Big ideas from the 2023 Causal Data Science Meeting

Last week, I enjoyed attending parts of the annual virtual Causal Data Science Meeting organized by researchers from Maastricht University, Netherlands, and Copenhagen Business School, Denmark. This has been one of my favorite virtual events since the first iteration in 2020, and I find it consistently highlights the best of the causal research community: brining together industry and academia with concise talks that are at once thought-provoking, theoretically well-grounded, yet thoroughly pragmatic.

While I could not join the entire event (running in CET time, some sessions fit snuggly between my first cup of coffee and first work meeting of the day in CST), this year’s conference did not disappoint! Below, I share a sampling with five “big ideas” from the sessions.
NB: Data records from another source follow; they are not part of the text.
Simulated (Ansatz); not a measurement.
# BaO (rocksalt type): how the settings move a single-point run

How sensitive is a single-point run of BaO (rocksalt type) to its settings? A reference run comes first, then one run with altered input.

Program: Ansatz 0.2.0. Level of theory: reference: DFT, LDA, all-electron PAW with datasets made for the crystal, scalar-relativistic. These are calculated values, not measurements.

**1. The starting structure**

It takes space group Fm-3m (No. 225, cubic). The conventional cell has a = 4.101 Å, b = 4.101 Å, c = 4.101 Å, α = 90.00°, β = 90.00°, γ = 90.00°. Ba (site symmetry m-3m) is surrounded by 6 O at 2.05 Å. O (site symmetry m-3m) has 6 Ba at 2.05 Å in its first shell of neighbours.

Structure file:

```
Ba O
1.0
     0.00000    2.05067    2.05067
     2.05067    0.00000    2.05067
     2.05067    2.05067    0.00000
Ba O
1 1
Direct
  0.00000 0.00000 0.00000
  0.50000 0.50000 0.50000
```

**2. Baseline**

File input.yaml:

What’s the current “gold standard” of causal ML methods in industry? Dima Goldenberg presented a great case study on heterogeneous uplift modeling at Booking.com. (While I couldn’t find the exact slides or paper, you can get a flavor of Booking’s work in experimentation and causal inference from their excellent tech blog )
How does causal evidence add value? Robert Kubinec conceptualized a measurable spectrum of descriptive to causal studies based on entropy. This framework broadens the aperture to think about how both quantitative and qualitative evidence can come together to form causal conclusions. (Preprint)
But how do we know the methods work? Causal methods are notoriously hard to validate since, by definition, we lack a ground truth against which to compare our estimate. To validate new methods, Lingjie Shen and coauthors presented one approach with their new [RCTrep R package] (https://github.com/duolajiang/RCTrep) which can be used to compare outcomes between real-world data (RWD) and randomized control trial data (RCT).
And what do we do when they can’t get all the way there? Carlos Fernández-Loría and Jorge Loría talk on “Causal Scoring” explores how we can accept and make use of “causal ranking” or “causal classification” even when we do not believe we can generate fully credible, calibrated causal estimates. By defining which type of estimand is really necessary for a specific use case, they show how one can tailor their modeling approach and broaden the range of applications. (Preprint)
Finally, do the best methods that correctly accrue causal evidence and validate matter? Ron Berman and Anya Shchetkina tackled this question in their paper about when correctly modeling uplift heterogeneity does and doesn’t matter. They decomposed potential causes using real-world marketing and public health examples and presented a methodology for identifying when uplift-based personalization makes a business impact (I couldn’t find pre-print, but they also presented at MIT’s CODE this week, so hopefully there will be a video soon!)

One of the joys of the causal DS community’s mindset is the inherent focus on impact and pragmatism, and this year’s conference continued to deliver in that vein. I’m marking my calendar (and setting my 4AM alarm!) for next year already.